Several ethical dilemmas arise when talking about visual images. Visual bias in the media occurs in two forms: manipulation before capturing the image - through camera angles, lighting, and placement of the subject - and manipulation after capturing the image - through digital manipulation, cropping, or changing the speed of the video.
The more subtle manipulation occurs before the image is taken when choices such as camera angle and lighting can add a subjective tone. These are often not even thought of as manipulation but they can have an effect on the way the viewer sees the subject. These techniques can make anyone look good or bad. A 1947 Life magazine photo spread illustrates this point. The magazine ran a series of photos challenging readers to distinguish the mystery writers from the criminals as a way of disproving the theory that some people have criminal faces. Although all the photos were shot using the same focal length, the mystery writers who were intended to be mistaken as criminals were photographed in poor lighting from unflattering angles.
An established body of literature has documented visual bias from the way television images are constructed as well. See Visual Bias Research. Scholars have used content analysis to show that camera angles and focal lengths used with moving images can have a biasing effect. Kepplinger (1982) asked photojournalists the techniques they used to put a person in a negative light. He then looked for such practices in election coverage to show how the "optical commentary" biased coverage. Grabe (1996) also found visual bias in South African election coverage. Tiemens (1970) used experimental design to show how camera angles affected the credibility of people featured in the news. Other experimental studies have shown that these biased camera angles can create negative impressions of the people featured and that viewers use these impressions to unconsciously judge the people in the news (Mandell & Shaw, 1973).
These studies look at the way images are chosen and framed when taking still photos or video. Far more blatant and conscious is manipulation after the image is captured. Generally, digital imaging technology is used to correct mistakes such as poor lighting or to restore old photographs by removing scratches or enhancing faded negatives. Sometimes, however, more dramatic changes are made such as removing an object that is visually unattractive of distracting, such as a soda can or light pole. Other times the image is digitally enhanced to change the appearance of the main subject. Well-publicized examples include whitening and straightening the teeth of septuplets mom Bobbi McCaughey for a Newsweek cover photograph or darkening a photograph of O.J. Simpson on the cover of Time magazine. An example of digital manipulation from television news is placing the CBS symbol over an NBC advertisement in Times Square during New Year's coverage.

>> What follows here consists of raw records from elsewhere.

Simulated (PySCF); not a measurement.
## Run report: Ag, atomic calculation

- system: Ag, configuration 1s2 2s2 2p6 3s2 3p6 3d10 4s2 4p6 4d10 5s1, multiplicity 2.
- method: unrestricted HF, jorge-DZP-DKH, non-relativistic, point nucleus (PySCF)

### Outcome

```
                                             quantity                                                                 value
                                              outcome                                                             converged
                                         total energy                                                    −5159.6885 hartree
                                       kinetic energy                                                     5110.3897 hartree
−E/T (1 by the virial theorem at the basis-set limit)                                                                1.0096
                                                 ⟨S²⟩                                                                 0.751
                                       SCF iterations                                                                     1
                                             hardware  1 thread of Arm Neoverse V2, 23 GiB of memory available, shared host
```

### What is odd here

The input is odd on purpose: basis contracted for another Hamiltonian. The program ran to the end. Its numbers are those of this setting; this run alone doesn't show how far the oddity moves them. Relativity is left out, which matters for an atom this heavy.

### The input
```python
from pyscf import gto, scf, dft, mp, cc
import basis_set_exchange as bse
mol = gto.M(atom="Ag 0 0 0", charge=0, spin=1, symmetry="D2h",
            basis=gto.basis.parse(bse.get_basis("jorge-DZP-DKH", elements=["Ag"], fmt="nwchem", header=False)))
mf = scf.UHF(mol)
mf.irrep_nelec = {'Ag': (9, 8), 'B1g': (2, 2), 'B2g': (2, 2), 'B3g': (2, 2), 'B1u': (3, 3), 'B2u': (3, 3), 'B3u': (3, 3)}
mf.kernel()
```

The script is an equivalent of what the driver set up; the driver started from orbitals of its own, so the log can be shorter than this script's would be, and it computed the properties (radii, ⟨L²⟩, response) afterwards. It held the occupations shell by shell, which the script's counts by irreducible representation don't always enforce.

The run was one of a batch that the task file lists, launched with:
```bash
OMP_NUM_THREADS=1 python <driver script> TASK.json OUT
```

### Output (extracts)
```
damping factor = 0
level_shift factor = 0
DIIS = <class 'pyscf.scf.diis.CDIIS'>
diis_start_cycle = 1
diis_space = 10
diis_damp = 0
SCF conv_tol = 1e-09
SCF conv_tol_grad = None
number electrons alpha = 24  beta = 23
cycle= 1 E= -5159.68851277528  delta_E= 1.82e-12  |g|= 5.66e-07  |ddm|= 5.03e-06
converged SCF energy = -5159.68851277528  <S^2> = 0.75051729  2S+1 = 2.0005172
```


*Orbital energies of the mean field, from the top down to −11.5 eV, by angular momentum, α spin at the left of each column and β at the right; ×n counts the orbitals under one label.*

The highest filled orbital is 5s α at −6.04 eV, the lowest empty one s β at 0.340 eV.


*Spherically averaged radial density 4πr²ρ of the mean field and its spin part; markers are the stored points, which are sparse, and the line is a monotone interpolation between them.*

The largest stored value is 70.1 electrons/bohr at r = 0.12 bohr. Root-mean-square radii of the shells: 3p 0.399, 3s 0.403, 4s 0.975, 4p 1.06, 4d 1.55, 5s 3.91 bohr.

These are areas for discussion and debate and you'll talk more about them in an ethics course. For now, the idea is to think about ways that you are manipulating the image. Also, think about how your chosen profession and the viewers would respond to such manipulation.

For example, surveys of photo editors showed that they were critical of digital alteration of photos beyond standard cropping or lightening (Reaves, 1993). Empirical studies have also documented how viewers perceive manipulation of images (Huang, 2001). One of the subjects in Huang's study (2001) said of the O.J. Simpson manipulated photo, "They wanted him to look dark and like a criminal (before) the court every tried him (Huang, 2001, p. 162). Studies have also documented how slowing videotape speed can create negative impressions about the people shown (Barnett & Grabe, 2000).
This potential for bias from visual images must be considered when taking and editing photographs or video. Professional organization standards are also good places consult for guidance on ethics and visual images. What is acceptable in public relations many not be okay at a newspaper.
Here are some links to professional organization code of ethics:

Radio and television news director's association. Here you will find an evolution of the standards for broadcast news as well as the text of the current code.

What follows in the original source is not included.